One of my students once went to the administration of the school where I taught to complain about the language being used in my class. It was frequently graphic and sexist and she felt that this made the class an unsafe environment. And so I had to sit down with people who had the power to fire me and answer her charge.
Here’s the thing: I was teaching playwriting, and the language wasn’t anything I or any of her classmates were using in the lectures or our discussions about the plays they were writing. What she was objecting to was the language her classmates wrote for their characters. They wrote a lot of characters who were assholes. When this became clear, the representatives of the administration said that, though they could weigh in on what words I or her classmates used as ourselves, they weren’t going to tell playwrights what the characters they created could say. If I remember correctly, the complainant left the class not long after.
This memory came back to me as I was watching Babe, Jessica Goldberg’s new play about the music business. Gus (played by Arliss Howard) has grown rich from discovering, producing and promoting rock acts, with the considerable assistance of his longtime associate Abby (Marisa Tomei). Truth to tell, Abby has done much of the work Gus has been paid outrageously well for. She isn’t starving by any means, but she also doesn’t have multiple homes or the money in the bank he does. She has also had to shrug off a lot of his casually bad behavior as what goes with the territory.

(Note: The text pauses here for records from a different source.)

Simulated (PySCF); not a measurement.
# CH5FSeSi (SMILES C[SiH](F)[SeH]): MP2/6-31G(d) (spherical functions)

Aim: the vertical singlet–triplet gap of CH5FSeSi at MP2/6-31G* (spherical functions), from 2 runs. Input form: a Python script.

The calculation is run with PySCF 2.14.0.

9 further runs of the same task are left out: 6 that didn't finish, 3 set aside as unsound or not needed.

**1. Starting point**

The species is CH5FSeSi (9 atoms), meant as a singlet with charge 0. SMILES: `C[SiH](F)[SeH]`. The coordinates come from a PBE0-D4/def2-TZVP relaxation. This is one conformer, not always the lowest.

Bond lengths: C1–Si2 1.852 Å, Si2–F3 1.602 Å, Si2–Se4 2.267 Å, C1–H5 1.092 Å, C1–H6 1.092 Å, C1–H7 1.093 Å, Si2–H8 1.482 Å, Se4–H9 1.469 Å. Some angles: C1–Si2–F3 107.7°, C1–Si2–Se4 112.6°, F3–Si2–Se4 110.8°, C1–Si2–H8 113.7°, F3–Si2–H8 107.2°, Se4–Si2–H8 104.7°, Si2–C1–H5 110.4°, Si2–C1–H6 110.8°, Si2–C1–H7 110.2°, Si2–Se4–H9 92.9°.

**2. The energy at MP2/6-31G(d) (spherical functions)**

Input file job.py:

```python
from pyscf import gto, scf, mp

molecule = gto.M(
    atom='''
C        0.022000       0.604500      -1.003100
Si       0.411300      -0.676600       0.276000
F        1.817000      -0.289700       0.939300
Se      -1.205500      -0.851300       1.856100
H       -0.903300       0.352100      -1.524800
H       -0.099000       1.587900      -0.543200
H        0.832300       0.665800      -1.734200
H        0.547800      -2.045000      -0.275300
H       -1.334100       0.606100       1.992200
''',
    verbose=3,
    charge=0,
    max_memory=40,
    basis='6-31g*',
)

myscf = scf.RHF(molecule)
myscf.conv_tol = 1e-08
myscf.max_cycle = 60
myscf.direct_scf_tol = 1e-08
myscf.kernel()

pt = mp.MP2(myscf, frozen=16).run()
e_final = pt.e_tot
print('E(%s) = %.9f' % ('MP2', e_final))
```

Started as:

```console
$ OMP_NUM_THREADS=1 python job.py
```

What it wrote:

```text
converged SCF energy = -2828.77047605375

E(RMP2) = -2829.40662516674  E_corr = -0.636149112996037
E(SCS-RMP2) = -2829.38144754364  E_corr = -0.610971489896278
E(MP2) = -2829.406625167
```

But then part of the mystique of the rock world has its roots in bad behavior. The image of rock personalities is frequently based on the purposeful violation of societal norms. They famously trash hotel rooms, party hard, lurch in and out of rehab, and have sex with anything that moves. What’s more, the language in much popular music includes words that, if you used them in an office, would secure you an appointment with HR. In the play, Gus is about to be jettisoned from his job for indulging privately in behavior celebrated by the music and artists he has helped promote. The play adds a complication with the observation that, by putting up with Gus for years in order to keep the job she loves, Abby is also in danger.
Howard and Garcie McGraw (in the demanding double role of a new employee in the office and the memory of a dead rock legend) do strong work under Scott Elliott’s direction in this production for the New Group. I admire Goldberg’s writing for its clear-sightedness. From my sporadic dealings with the music industry, I believe she’s caught some of the power dynamics accurately. But I wish I cared more about Abby’s dilemma. This is not a criticism of Tomei, who gives Abby a caginess which goes a long way towards explaining how she has managed to continue swimming in a business filled with sharks. Maybe it’s that her passion seems to be most engaged with her memory of a dead star rather than anything or anyone in the present. Whatever the reason, I felt curiously unmoved by her dilemma.
Incidentally, much of the language in the play would have driven that student of mine nuts.